Derek Kartun (9 August 1919 – 11 January 2005) was a complex and difficult to define individual. His family were of mixed European and Jewish heritage and their milieu was that of abundant luxury and interest, mixing with the cultural bourgeoisie and international artists of repute. Derek himself was a somewhat incongruous amalgamation of left-wing activist, captain of capitalism and journalist. Upon leaving school he worked in an advertising agency, then as a script writer for “B” movies for M.G.M, where he met his soon to be close friend the writer and journalist Claud Cockburn.
During World War Two Kartun found his political purlieu in the Communist Party. He produced a number of books and assisted Cockburn by penning articles for his somewhat contentious news-sheet The Week. He joined the staff at the Daily Worker in 1945, eventually becoming its Foreign Editor, which led to his bearing witness to the April 1948 Siege of Jerusalem and the painful birth of the new state of Israel.
Kartun and his wife, Gwen Farrow, immersed themselves in the world of the left-wing intelligentsia, their home in Kensington becoming a focal point for those of a similar bent. By the time of the Hungarian uprising and its brutal suppression by the Soviets in 1956, Kartun was becoming disillusioned with communist dogma, and transferred his allegiance to the Labour cause.
Kartun then spent a number of years oiling the wheels of capitalism, becoming chairman of the clothing company Staflex, before making a return to writing in the form of a series of spy novels.

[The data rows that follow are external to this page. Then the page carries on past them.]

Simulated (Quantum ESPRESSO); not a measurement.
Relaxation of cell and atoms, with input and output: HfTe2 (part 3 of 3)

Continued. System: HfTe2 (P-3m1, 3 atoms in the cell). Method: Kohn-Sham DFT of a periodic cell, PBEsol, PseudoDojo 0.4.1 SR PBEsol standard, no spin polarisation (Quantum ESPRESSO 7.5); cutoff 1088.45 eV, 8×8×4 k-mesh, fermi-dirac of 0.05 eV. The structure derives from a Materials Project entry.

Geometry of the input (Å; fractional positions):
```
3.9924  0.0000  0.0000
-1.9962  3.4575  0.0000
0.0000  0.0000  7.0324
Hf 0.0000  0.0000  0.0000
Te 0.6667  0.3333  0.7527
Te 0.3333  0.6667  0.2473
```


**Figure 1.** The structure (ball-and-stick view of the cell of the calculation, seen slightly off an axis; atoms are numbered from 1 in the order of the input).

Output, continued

Although never one to blindly follow the Communist manifesto, Kartun retained a strong sense of injustice for all of those who were oppressed or exploited by “the system”. In “This is AMERICA” he writes of American life in general, with special attention payed to its ethos, political set-up and economic structure, describing the deleterious consequences of an over-commercialised culture on those exposed to its capitalistic whims and omnipotent political establishment.